So with all these different types of “realms of the dead” I had to figure out how I’d use them. And, as always, my goal was to remain as faithful to the myths as possible.

My first step was to give myself some elbow room. My entire fictional world is an alternate version of our Earth and its history.

Next, I made my world “pre-human” meaning that my Aesir, Vanir, Jotunn, Alvar and Svartalvar have yet to encounter us — regular humans. This opened up some really cool (imo) possibilities.

We also meet my major characters (Odin, Hel, etc.) at different places in their mythological lives (ie, our myths). So, my Hel is not yet Queen of Helheim. But, my Odin has sacrificed “himself to himself” upon Yggdrasil. At the start of BK1 he’s maybe half of the Odin we know. He develops fully into “our” Odin by the end of BK3.

With respect to reconciling the realms of the dead, the major stopping point for me was that Odin and Hel are enemies. I had to figure out why and how Odin would cede power over the dead to her. I think I’ve figured out a pretty good rationale there which, for spoiler reasons, I won’t go into here.

In BK1 it was sufficient to hand-wave at the relationship between Odin and Hel because it doesn’t really matter and she doesn’t appear on stage. But in BK2 she does. And the antipathy between her and the Aesir (and Odin in particular) becomes a big deal.

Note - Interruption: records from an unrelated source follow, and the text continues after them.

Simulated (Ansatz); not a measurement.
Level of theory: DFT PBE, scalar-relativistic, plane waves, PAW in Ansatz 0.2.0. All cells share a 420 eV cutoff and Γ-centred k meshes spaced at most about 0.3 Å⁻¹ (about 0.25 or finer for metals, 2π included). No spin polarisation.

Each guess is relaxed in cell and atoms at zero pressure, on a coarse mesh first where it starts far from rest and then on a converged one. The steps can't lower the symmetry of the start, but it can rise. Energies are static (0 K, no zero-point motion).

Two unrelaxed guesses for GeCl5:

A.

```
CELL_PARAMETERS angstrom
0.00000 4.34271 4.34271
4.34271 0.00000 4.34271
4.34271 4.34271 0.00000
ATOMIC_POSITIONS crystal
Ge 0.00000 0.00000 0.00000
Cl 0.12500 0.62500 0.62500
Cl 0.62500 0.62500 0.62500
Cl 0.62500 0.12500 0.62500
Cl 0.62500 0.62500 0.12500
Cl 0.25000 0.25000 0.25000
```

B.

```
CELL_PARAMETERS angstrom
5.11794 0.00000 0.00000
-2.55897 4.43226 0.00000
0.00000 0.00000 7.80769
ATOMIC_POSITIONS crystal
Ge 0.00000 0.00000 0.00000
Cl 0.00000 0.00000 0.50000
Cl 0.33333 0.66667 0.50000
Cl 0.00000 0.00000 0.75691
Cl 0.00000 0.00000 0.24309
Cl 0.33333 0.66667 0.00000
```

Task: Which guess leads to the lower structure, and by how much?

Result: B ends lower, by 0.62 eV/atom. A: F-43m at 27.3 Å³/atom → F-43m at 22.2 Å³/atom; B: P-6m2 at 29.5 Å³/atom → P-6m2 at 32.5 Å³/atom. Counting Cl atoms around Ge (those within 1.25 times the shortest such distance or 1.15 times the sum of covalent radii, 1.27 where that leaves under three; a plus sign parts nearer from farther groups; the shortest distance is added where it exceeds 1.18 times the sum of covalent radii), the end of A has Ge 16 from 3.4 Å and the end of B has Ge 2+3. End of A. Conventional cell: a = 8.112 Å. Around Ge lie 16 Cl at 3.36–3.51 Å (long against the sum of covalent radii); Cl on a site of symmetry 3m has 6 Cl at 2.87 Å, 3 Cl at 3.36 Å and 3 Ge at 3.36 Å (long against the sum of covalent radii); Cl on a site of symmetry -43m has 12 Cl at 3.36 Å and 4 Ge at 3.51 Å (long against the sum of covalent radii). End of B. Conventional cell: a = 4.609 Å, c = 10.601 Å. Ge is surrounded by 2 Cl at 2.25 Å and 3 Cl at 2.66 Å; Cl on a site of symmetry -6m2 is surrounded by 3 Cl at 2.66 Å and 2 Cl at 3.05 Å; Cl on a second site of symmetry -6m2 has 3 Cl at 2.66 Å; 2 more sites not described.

Another aspect to the whole consistent realms of the dead dealio involved integrating that afterlife into the magic system. I needed reasons for why Hel and Odin could do things. And I needed a system for what happens when people die.

Some of the questions I had to answer include:

  • Do the inhabitants of my world believe in souls/spirits?
  • What happens to the spirits of dead people? What happens to the physical body?
    • The Norse believed in the hugr (spirit) and the hamr (body/flesh). This belief is integral to my magic system.
  • Are there differences in what happens to the spirits of the dead Aesir, Jotunn and Vanir? What about humans?
  • Why is Odin able to summon and interrogate the dead?
  • Why does Hel gather to her the spirits of those who have not died in battle? How is she able to do that?
  • Why does Odin send the valkyrie to gather (human) souls? How do the valkyrie do that?
  • Why do Odin and Freyja divide those human souls between them?
  • We know all this from the myths — or some of it, at least — but I needed solid narrative reasons. I also don’t have all the answers yet.

And speaking of bringing the dead back to life, I’m having some fun with the Einherjar. In BK1 they are all living men and women. So, that’s one thing I’m hoping is going to set off alarm bells for all readers who Norse myth — i.e., wtf, these Einherjar are supposed to be dead zomg!? And for those who don’t know who/what the Einherjar are, I’m hoping that what develops is a big, inevitable surprise.

But hang on tight, ’cause I don’t deliver on any of that till BK3.

The traveling cast…

This past month I’ve eased up on the writing throttle. I dropped from a ~16 hour/week writing schedule back to about 6 hours/week. I’ve written a few scenes, edited some others but, mostly, I’ve focused on outlining.

In prior posts I’d mentioned how bloody that process was (and will continue to be). The new structure works pretty well (atm), but it needs a lot of work. Most of the existing ~60K words will get heavily edited or thrown out wholesale. Much of that’s b/c: the writing’s crap, scenes are moved around, characters removed (or added) to scenes, etc.

To reorganize BK2 I focused on travel times. Boring, but necessary since there’s a ton of travel. I’ve already mentioned Hermod’s journey, but along with that:

  • Frigg’s stuck in Gladsheim managing things, but then she leaves to speak with a Jotunn woman named Thokk. She has to be back in Gladsheim for the final scene(s).
  • Vaft & Hyrrokin have to get from Jotunheim to Gladsheim. Because reasons.
  • Odin arrives back (late) and aside from a quick jaunt down to see the Norns and then, a bit later, to the High Seat with Heimdall, he stays in Gladsheim.
  • Freyr and Freyja travel from Alvheim and Vanaheim, respectively, to Gladsheim. And, then, oops, Odin asks if Freyr brought Skidbladnir. No, Freyr, says, I rode Gullinbursti. Well dangit, Odin says, I need that ship. How long to get it here? (BTW, this is all prep for BK3.)
  • Thor zips into Gladsheim (b/c of the culminating event in BK1), Frigg orders him into Utgard’s frozen north (b/c of what Vidar found there), but he then HAS to be back in time for BK2’s climactic scenes.
  • Loki meets Odin “on screen” for the first time and then, at Frigg’s request, goes to Helheim. Then he has to get back to Gladsheim.
  • Vidar has to get back from Utgard, get to Vithi (his home), get to Gladsheim, get to Ifington, get back to Gladsheim and be present for the climactic scene.
    • One of the major changes I made was splitting up Vidar and Loki. In the “first” draft, I had them paired up for what I thought were good, dramatic, tension-raising reasons.
    • Then I decided it was silly and didn’t make sense time-wise. So, now they’re both alone & doing their own things.

So, with all that done, I’m really, really hoping that it’s not work in vain. Because, by Monday, I’ll have my editor’s comments back. Major changes to BK1 will ripple into the subsequent books.